Amazon and a subsidiary have agreed to pay millions to settle two separate privacy cases against its Alexa and Ring doorbell devices.
Both cases were taken by US government consumer watchdog, the Federal Trade Commission (FTC), and Amazon denies violating the law.
In a case against the Alexa voice assistant, Amazon agreed to pay $25m (£20.1m) to the regulator. The claim raised privacy concerns for children using Alexa.
The FTC said the company failed to delete recordings at the request of parents and kept them longer than necessary.
Amazon told Alexa users voice transcripts and location information would be deleted on request but failed to do so, the FTC said.

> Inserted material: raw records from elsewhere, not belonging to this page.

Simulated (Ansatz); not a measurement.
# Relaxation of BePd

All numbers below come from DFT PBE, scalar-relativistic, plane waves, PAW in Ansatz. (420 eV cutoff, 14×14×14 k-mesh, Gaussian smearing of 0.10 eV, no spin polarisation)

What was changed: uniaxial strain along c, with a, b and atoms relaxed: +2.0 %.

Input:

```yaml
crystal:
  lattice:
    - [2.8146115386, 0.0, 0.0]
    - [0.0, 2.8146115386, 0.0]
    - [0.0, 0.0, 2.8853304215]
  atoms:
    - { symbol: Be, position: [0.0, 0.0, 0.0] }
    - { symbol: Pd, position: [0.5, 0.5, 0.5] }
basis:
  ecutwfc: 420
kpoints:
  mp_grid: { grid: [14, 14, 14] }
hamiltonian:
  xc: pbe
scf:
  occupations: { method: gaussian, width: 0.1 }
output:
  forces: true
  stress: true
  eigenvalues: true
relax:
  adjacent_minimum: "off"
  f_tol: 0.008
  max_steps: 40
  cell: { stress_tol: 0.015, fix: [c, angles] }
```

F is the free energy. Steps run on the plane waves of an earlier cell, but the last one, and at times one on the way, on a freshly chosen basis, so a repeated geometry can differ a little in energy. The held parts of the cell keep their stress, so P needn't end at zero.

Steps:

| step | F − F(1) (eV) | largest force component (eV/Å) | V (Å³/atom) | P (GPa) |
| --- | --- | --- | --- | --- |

A separate complaint was made by the FTC over the Amazon Ring doorbell which allows residents to hear, see, speak to and record callers.
The complaint alleged Amazon employees had unrestricted access to customers' sensitive video data via Ring, and detailed one instance from 2017 of a now former staff member spying on dozens of female customers with cameras placed in bedrooms and bathrooms.
They were sacked after a colleague noticed their misconduct.
Under the FTC agreement, Ring will pay $5.8m (£4.66m) and is required to disclose to customers how much data access the company and its contractors have.
In February 2019, Ring had changed its policies so that most employees or contractors could only access private customer video with consent.
In response to both settlements, Amazon told Sky News it built its Alexa devices "with strong privacy protections and customer controls" and had "promptly addressed" the issues raised by the FTC "years ago".
"At Amazon, we take our responsibilities to our customers and their families very seriously," it added.
"Our devices and services are built to protect customers' privacy, and to provide customers with control over their experience.
"While we disagree with the FTC's claims regarding both Alexa and Ring, and deny violating the law, these settlements put these matters behind us."